What to do if you see degraded performance over NSD protocol

This topic describes the issues relating to degraded performance over NSD protocol.

Compared degraded performance to what? Is there a repeatable test and a baseline to compare to? "It is slow" is not a valid measurable metric. You must have a baseline to compare to.

There are multiple tools to create that. The product includes nsdperf, but you can choose other available tools in the market such as ior, iozone, bonnie++.

Things to check:
  • First, check the network end to end.
  • Review any changes that are done to either the clients or servers (sysctl, software updates)
  • Check OS resources on the client system (CPU, memory, swap in and out)
  • Check OS resources on the server system.
  • Look for mmhealth events.
  • Look for SMART events (if applicable).
  • Restart the client.
If you still see degraded performance compared to your baseline with the repeatable test, it is time to gather some information and contact IBM®, as follows:
  • Generate an IBM Storage Scale snap on IBM Storage Scale Erasure Code Edition cluster.
  • Generate an IBM Storage Scale snap on the client cluster.

You can already contact IBM support with the above snaps. If you suspect any issues at the disks level, you must engage with the disk vendor tools. In addition, you might gather the following information and attach to the IBM case.

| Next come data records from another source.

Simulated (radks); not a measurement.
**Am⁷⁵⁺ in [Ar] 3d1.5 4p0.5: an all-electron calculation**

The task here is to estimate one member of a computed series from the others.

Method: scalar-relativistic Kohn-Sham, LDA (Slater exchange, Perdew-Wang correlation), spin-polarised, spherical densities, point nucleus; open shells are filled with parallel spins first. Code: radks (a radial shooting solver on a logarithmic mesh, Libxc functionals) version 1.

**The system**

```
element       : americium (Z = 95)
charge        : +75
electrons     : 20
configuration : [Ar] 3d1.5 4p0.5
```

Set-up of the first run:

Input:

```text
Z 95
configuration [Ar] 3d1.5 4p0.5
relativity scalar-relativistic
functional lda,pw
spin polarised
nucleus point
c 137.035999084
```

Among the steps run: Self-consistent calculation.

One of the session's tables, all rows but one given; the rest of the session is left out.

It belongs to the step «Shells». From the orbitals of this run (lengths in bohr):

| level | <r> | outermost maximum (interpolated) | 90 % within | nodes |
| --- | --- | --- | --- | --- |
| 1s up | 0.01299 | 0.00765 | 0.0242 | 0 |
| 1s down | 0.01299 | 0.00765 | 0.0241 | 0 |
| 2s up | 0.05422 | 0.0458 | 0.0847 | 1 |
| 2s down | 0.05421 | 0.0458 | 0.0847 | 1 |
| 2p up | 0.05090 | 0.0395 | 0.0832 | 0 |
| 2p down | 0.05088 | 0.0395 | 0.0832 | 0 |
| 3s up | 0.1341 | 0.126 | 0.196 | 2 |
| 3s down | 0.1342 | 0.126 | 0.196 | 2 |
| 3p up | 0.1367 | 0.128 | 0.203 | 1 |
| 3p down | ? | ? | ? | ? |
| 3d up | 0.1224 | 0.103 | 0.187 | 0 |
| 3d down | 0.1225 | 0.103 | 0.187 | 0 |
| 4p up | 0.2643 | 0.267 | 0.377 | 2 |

ICT (intercompletion time) data is a full I/O trace that gives size, seek distance, LBA, queue depth at time of completion, overall response time of the I/O and the completion time of this I/O relative to the previous or relative to the start of the I/O, whichever is later, for each pdisk I/O request. Things to look for would be the distribution of the ICT times, comparison of the response time to ICT time, and so on. And checking whether anomalies are specific to hardware domains or to particular ranges of time. This data can be useful to IBM support to help determine many different types of issues.

When you contact IBM support, compile the following data in addition to your baseline and the results that you obtain that differ from the baseline. Also, include an overview of the environment and the tools as versions used to create the baseline:
  • Gather ICT debug data:
    • Create a directory to host the debugs. You can use NFS or separate disk, as it can generate a fair amount of data. In the following example, /tmp/mmfs/ict is used:
      # mkdir /tmp/mmfs/ict
    • Enable the gather of ICT data on IBM Storage Scale Erasure Code Edition node:
      #mmchconfig nsdRAIDICTLogDir=/tmp/mmfs/ict,nsdRAIDDetailedICTLogging=all -N NODE i
      
    • Once you re-created the performance degradation against the baseline, set the login back to default and tar the information to be sent to IBM:
      #  mmchconfig nsdRAIDICTLogDir=default,nsdRAIDDetailedICTLogging=default -N NODE -i
      
      # tar -czf ict.tgz -C /tmp/mmfs ict
    • Attach the compressed file to the IBM case.
  • Unbalance of vdisk partition distribution:
    • Add the output of the following command from IBM Storage Scale Erasure Code Edition nodes to a text file and add it to the IBM case.
      # /usr/lpp/mmfs/bin/mmfsadm test vdisk vdDist 1